Markets React to Alphabet’s Earnings Disappointment
U.S. equity futures turned lower after Alphabet’s Q4 earnings fell short of expectations, sending its stock plummeting 7.6% in extended trading and erasing $192 billion in market cap. The tech-heavy Nasdaq futures fell 0.5%, while S&P 500 futures lost 0.4%, reflecting concerns over rising capital expenditures in the AI arms race. Investors are now shifting focus to upcoming earnings from Uber, Ford, Qualcomm, and Disney, which could set the tone for broader market sentiment.

Trade Tensions and U.S. Policy Uncertainty Weigh on Sentiment
Markets remain cautious following China’s retaliatory tariffs on $14 billion of U.S. exports, a response to Trump’s 10% levy on Chinese goods. Analysts note that while China’s countermeasures are measured, they may not be enough to pressure the U.S. to reverse its stance. Additionally, Trump’s unexpected comments about taking control of Gaza for economic development introduced a new layer of geopolitical uncertainty, further fueling market volatility.
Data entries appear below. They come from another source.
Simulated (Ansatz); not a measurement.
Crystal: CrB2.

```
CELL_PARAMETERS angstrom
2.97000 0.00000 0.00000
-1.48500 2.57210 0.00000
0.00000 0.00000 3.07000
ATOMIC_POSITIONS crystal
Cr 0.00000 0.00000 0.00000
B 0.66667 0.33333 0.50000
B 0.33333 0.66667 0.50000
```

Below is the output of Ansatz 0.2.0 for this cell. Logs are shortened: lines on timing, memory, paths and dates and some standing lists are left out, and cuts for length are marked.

Dollar Weakens as Treasury Yields Retreat
The U.S. dollar retreated after Treasury yields declined, with the Dollar Index (DXY) falling to 108.050 from Monday’s high of 109.880. The USD/JPY pair dropped 0.7% to 153.09, a seven-week low, as Japanese government bond yields surged on strong wage growth data, reinforcing expectations of further Bank of Japan tightening. The euro rebounded to $1.0380, recovering sharply from a two-year low of $1.0125 hit earlier in the week. The USD/CAD pair also fell to 1.4327, pulling back from a 22-year high of 1.4792.

Gold Hits Record High as Safe-Haven Demand Climbs
Gold prices surged to a fresh all-time high of $2,848 per ounce, driven by a weaker dollar, lower Treasury yields, and heightened risk aversion. The ongoing trade conflict and geopolitical concerns continue to bolster safe-haven demand, making gold one of the strongest performers in recent sessions. Oil Prices Edge Lower Amid U.S.-China Trade War and Iran Sanctions Oil prices dipped after China imposed tariffs on U.S. crude imports, adding downward pressure on global demand.

Brent crude fell 35 cents to $75.85 per barrel
WTI crude dropped 22 cents to $72.48 per barrel However, losses were limited as reports suggested Trump is reinstating his "maximum pressure" policy on Iran, aiming to reduce Iranian oil exports to zero, which could tighten supply in the coming months.

Market Outlook: Volatility Remains High
With earnings season in full swing, trade tensions escalating, and the Federal Reserve’s rate path uncertain, markets are bracing for continued volatility. Investors will be closely watching: U.S. jobs data on Friday (Nonfarm Payrolls) Further policy developments from Trump’s administration China’s next move in the trade war For now, risk sentiment remains fragile, with traders seeking safe havens in gold and the yen, while equities navigate a turbulent landscape.